Final Words

The launch of the Radeon HD 7970 has presented us with a great deal of data and even more subjects to consider, so it’s difficult in the best of times to try to whittle this down to a single conclusion. Nevertheless, based on our testing I believe there are two distinct conclusions to be drawn: the case for gaming, and the case for computing.

Gaming

At the end of the day the 7970 is specifically targeted as a gaming workhorse. Regardless of any architecture changes, what’s important is how fast the card is, how much it costs, whether it works correctly, and what its physical attributes are like. With respect to all of these aspects AMD has made an acceptable card, but this is not a groundbreaking product like we’ve seen in the past.

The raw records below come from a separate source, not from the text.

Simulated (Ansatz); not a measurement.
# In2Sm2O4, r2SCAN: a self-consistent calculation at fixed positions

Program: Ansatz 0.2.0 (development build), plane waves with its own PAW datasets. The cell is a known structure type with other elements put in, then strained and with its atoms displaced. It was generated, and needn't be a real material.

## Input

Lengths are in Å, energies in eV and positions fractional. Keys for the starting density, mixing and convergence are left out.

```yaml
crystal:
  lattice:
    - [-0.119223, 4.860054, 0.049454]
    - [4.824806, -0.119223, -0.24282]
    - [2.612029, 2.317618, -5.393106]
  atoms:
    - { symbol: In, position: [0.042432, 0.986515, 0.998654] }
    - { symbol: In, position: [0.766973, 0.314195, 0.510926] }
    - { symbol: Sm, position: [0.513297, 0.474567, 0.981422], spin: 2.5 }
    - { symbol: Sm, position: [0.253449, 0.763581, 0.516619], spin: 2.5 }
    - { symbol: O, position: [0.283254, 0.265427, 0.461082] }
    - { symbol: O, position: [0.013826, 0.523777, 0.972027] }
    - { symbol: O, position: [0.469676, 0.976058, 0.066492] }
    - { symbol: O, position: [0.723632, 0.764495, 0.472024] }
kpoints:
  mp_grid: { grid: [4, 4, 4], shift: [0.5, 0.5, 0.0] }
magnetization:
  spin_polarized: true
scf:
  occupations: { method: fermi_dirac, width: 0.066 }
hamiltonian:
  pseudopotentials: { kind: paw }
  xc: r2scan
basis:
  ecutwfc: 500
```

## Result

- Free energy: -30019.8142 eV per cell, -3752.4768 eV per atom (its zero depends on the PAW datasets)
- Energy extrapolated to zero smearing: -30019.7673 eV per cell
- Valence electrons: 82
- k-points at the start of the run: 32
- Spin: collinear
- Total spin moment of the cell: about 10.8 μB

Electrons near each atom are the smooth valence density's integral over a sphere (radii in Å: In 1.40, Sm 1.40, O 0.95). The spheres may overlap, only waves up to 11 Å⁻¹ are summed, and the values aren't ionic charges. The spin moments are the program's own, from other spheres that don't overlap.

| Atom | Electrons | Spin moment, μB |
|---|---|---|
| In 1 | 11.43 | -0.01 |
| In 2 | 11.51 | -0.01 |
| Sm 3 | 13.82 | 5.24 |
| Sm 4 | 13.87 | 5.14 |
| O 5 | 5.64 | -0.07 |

The fact of the matter is that since 2008 we’ve become spoiled by AMD’s aggressive pricing. More than anything else the low prices of the Radeon HD 4870 and Radeon HD 5870 made those products superstars thanks to their performance for the price and their undercutting of NVIDIA’s competing cards. The Radeon HD 5870 was definitely fast, but at $379 it was a steal, which is part of the reason prices for it never stabilized at that low a level.

At the same time the 7970 is not the 5870. The 5870 relative to both NVIDIA and AMD’s previous generation video cards was faster on a percentage basis. It was more clearly a next-generation card, and DX11 only helped to seal the deal. Meanwhile if you look at straight averages the 7970 is only around 15-25% faster than the GTX 580 in our tests, with its advantage being highly game dependent. It always wins at 2560 and 1920, but there are some cases where it’s not much of a win. The 7970’s domination of the 6970 is more absolute, but then again the 6970 is a good $200 cheaper at this point in time.

Meanwhile the presence of previous generation dual-GPU cards will continue to muddle the picture a bit further. We remain as sheepish as ever on multi-GPU cards and believe a high performance single GPU card is still a better investment in most situations, but there’s no denying that the GTX 590 and Radeon HD 6990 are quite capable cards today if you can put up with the noise and the inherent issues with alternate frame rendering.

Ultimately the past few years have seen AMD make great technical progress, but on the business side of things it’s NVIDIA that has made all the money. GCN will help AMD here by improving their professional product line, but the other part of that equation is for AMD to stop selling their cards for so little when they don’t have to. And this is what we’re seeing with the Radeon HD 7970. AMD has chosen to price the 7970 like a current generation card – it’s priced relative to a 3GB GTX 580 – and that’s a fair metric. What it isn’t is groundbreaking in any sense.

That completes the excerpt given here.